R-Type is the series that says goodbye to everyone at a party twice

rtypefinal

R-Type Final (2004)

A performer needs to know when to bow out. There’s nothing worse than seeing an aged, washed-up athlete who just won’t admit it to themselves that they have reached ‘The End’. Their legs have gone, mentally they’re no longer that vital step or two ahead, they can no longer last the distance. No matter how prime an athlete they once were, time eventually caught up to them, as it always does. They just haven’t accepted that cruel fact yet.

It’s not just the sportspeople either – it seems all of show business suffers from a reluctance to accept that their day in the sun is long over. This has to be true, otherwise the Rolling Stones wouldn’t have embarked on their sixth Worldwide Farewell Tour. They even came to Ireland, for God’s sake. And as my grandad always observed, they only come here when they’re finished.

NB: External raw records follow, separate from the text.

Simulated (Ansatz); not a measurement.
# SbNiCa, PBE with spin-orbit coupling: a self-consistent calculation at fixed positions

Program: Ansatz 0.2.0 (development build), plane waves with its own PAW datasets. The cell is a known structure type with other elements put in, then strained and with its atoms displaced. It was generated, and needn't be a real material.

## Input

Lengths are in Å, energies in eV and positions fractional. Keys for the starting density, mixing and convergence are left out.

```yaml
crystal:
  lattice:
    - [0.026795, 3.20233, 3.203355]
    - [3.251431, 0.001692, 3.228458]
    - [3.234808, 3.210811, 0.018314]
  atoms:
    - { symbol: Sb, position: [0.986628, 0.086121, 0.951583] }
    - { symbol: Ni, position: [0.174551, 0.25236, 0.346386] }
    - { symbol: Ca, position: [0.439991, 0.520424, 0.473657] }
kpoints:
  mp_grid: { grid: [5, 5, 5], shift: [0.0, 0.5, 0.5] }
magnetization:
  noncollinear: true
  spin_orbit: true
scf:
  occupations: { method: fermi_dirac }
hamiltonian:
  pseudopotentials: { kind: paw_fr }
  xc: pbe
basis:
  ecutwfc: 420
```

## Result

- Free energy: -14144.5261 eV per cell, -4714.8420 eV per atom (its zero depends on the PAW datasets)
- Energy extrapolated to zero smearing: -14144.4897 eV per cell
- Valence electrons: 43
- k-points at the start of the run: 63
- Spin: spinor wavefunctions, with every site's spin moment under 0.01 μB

At least R-Type Final knew when to call it a day. As the name would obviously suggest, this was to be the last game in the R-Type series of horizontal space-shooter games. I’m sure there’s been a number of arcade ports since, and I think there was even some wayward R-Type Tactics game. But in terms of progressing the pulp space story and delivering a dedicated, no-nonsense shooter, this is the denouement of the series.

Or so I thought, when the fates conspired against me in the cruellest possible way. Alright, that’s a touch dramatic, but consider this – I wrote this piece a few months ago, before a new R-Type title was quietly announced. Its name? R-Type Final 2. You’re joking, aren’t you? How unlucky can I get?

The PS2 game has ‘Final’ in the title. And not in the same way that Final Fantasy became a running joke, because once Final Fantasy II came out you knew where you stood with that one. The in-game text for Final even made more than one reference to this being the last title. One of the ships was called ‘Curtain Call’, and another ‘Grand Finale’, for God’s sake. I suppose Final meant Final in the same way that Brexit means Brexit.

It’s a shame for the original Final (…) because I really got a kick out of them naming it like that. It’s a bit sad really that at the time, they thought this would be the end, but at least they made no bones about it. And now a sequel comes along and threatens to make R-Type Final look stupid. The devs just better hope the game turns out good, or I shall hunt them down and throw them into quicksand – your cards are marked.

The R-Type formula didn’t change much over the years. Maybe that was its downfall, but how much can you change a simple enough space shooter? You control an R-Type spaceship, which predictably can take a whopping one hit before disintegrating into so many pieces of space clag.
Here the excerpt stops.